Answers for "excel vba modulo"


excel vba modulo

'VBA does have the 'Mod' operator:
MsgBox 5 Mod 2		   	'<--displays: 1   (5 ÷ 2 has a REMAINDER of 1)
'But bear in mind that it returns an integer value... always. 

MsgBox 11.5 Mod 3	   	'<--displays: 0   (But it should be 2.5)

'And in some cases it fails completely:

MsgBox 11 Mod 0.4	   	'<--Fails: Runtime error 11: division by zero

'It also does not always handle negative numbers correctly:

MsgBox -11 Mod 3	   	'<--displays: -2  (But it should be 1)
MsgBox 11 Mod -3	   	'<--displays:  2  (But it should be -1)

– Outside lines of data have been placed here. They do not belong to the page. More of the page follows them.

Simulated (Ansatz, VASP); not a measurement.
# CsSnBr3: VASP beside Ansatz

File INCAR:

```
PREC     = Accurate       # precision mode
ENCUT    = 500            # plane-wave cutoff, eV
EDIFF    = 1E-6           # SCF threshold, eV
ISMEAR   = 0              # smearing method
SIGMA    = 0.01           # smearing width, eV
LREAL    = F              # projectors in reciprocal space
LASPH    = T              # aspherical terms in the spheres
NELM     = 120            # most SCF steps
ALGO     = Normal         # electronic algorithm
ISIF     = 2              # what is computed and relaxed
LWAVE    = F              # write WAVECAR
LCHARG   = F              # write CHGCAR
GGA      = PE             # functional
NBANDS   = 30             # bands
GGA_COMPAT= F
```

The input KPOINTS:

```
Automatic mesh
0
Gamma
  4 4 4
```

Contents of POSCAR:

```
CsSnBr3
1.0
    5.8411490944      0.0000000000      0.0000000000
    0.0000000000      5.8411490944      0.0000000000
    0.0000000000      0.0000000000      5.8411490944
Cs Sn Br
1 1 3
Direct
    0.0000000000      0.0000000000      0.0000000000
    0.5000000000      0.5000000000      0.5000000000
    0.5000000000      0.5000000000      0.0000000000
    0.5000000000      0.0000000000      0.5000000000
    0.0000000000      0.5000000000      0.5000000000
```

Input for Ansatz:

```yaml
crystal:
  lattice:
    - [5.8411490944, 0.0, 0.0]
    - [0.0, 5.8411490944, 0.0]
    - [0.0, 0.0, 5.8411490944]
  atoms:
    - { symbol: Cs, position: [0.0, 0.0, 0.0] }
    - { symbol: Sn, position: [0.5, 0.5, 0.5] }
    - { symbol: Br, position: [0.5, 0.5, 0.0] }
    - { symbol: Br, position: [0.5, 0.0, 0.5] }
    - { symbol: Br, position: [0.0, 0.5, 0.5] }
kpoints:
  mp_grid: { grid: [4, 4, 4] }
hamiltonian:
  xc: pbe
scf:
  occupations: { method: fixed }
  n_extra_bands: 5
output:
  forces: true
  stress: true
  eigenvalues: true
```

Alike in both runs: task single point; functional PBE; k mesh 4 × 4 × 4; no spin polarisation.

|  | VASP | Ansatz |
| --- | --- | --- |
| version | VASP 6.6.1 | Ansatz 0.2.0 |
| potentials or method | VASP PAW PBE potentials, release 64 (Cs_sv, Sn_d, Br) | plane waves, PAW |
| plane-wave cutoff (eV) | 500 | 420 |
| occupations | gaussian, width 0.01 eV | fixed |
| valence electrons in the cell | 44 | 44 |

'The VBA 'Mod' operator also imposes limits on the size of 
'the operands. The operands are limited by the Long Integer data type,
'which maxes out at 2147483647:

MsgBox (2147483647 + 1) Mod 5	'<--Fails: Runtime error 6: overflow

'In contrast, the 'MOD()' worksheet function returns a Double
'floating point value... always. Also the 'MOD()' worksheet function
'handles negative and decimal operands correctly:

MsgBox [MOD(-11,3)]	   		'<--displays: 1      (Correct)
MsgBox [MOD(11,-3)]	   		'<--displays: -1     (Correct)
MsgBox [MOD(11.5,3)]		'<--displays: 2.5    (Correct)
MsgBox [MOD(2147483648,5)]	'<--displays: 3  	 (Correct)
MsgBox [MOD(11,0.4)]		'<--displays: 0.199999999999999

'But notice the floating point rounding error on the last example 
'above. It should calculate a result of precisely: 0.2

'And, calling the Excel object model is always inefficient, so it
'is better to stay with pure VBA when possible.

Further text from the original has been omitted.